<
>

Caroline Wozniacki, Angelique Kerber advance to US Open quarters

Caroline Wozniacki eliminated eighth-seeded American Madison Keys and Angelique Kerber took care of two-time Wimbledon champ Petra Kvitova as half of the women's quarterfinal draw was set at the US Open during Sunday play.

Wozniacki's 6-3, 6-4 win over Keys stretched her deepest run at a Grand Slam tournament in two years.

Wozniacki is a two-time runner-up at Flushing Meadows, but she is unseeded and ranked only 74th after a season filled with injuries and poor results.

"I know it sounds bad, but honestly, at this point I'm like, I really don't care what my ranking is," Wozniacki said. "Because if I'm not in the top five, I feel like it's not where I want to be, so at that point, whether I'm 20 in the world or 100 in the world, it doesn't matter because I'm going to play the same people anyway.

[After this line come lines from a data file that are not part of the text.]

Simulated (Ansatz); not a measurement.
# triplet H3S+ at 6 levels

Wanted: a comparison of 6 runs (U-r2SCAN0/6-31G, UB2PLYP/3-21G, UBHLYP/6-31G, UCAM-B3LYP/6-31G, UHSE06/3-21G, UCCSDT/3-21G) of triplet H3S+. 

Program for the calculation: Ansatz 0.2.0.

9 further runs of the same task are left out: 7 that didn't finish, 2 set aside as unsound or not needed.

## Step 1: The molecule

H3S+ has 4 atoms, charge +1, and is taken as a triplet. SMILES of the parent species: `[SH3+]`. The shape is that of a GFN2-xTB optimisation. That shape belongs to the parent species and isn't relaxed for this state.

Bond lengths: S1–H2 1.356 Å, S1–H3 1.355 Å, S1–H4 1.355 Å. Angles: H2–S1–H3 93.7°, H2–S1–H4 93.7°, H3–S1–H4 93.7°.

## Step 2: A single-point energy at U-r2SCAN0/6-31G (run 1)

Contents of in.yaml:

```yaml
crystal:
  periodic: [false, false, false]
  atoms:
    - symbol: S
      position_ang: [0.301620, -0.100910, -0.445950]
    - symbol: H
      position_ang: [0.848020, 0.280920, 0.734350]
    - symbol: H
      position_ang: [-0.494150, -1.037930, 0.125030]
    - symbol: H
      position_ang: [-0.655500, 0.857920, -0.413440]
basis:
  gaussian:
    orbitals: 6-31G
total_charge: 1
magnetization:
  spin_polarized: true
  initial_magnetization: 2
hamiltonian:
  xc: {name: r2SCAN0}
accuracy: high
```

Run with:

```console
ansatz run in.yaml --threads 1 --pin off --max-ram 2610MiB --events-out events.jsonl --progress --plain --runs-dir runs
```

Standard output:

"The main thing is that when I'm on court I have to believe in myself. That's what I care about, that I know that I can do it. I know I can beat anyone. I think it just sucks for some of the other players who have to play me early."

She hadn't won a match at a major in 2016 until arriving in New York. She lost in the US Open finals in 2009 against Kim Clijsters and in 2014 against Serena Williams.

With Kerber making the quarters, Williams will need to advance to the final to retain the No. 1 ranking.

On Sunday, Wozniacki made only seven unforced errors, 26 fewer than Keys.

Wozniacki will next play Anastasija Sevastova, who posted her second big upset of the tournament by beating 13th-seeded Johanna Konta 6-4, 7-5 to become the first Latvian woman to make the final eight at a Grand Slam since Larisa Savchenko in 1994.

"I still cannot believe it," she said. "Mentally I'm spent. Totally spent. But it's amazing."

Sevastova's previous best showing at a major was the round of 16 in the 2011 Australian Open. But after a series of injuries that drained the fun out of tennis, she retired in 2013.

During her break of nearly two years, Sevastova took classes in Austria in "leisure management" -- studying accounting and marketing in hopes of perhaps going into sports management.

When her health improved, she came out of retirement at the start of last season, never expecting she'd be making a deep run at a Grand Slam so soon.

She's more mature, both mentally and physically, Sevastova said. And it also helped that "I saw that there is life without tennis."

As in her second-round upset of third-seeded Garbine Muguruza, Sevastova wobbled under the pressure at first, failing to serve out the match. But as in that victory over the French Open champ, she finally closed out the win with a service break.

Sevastova broke Konta seven times in 11 service games.

"In the end I just stop thinking and I just try to play tennis," Sevastova said.

In the evening match, Angelique Kerber beat two-time Wimbledon champ Petra Kvitova 6-3, 7-5.

Kerber, the tournament's second-seeded player, was content to run Kvitova around the court and wait for her to make mistakes.

The Australian Open champ had only eight winners, but that was just fine in light of Kvitova's 43 unforced errors. She also had seven double faults -- the last on match point.

Kerber will face off against seventh-seeded Roberta Vinci, last year's US Open runner-up, who beat 99th-ranked Lesia Tsurenko 7-6 (5), 6-2.

Vinci has never reached the quarters at any of the other three Grand Slams, but she has now done it four times at Flushing Meadows.

She made her first major final here last year at age 32, stunning Serena Williams in the semis to thwart the American's Grand Slam bid.

Vinci has been bothered by an injured left Achilles tendon and struggled physically at times Sunday.

Exhausted after the match, she had tears in her eyes. The 27-year-old Tsurenko had never been past the third round at a major before this tournament.

Information from The Associated Press was used in this report.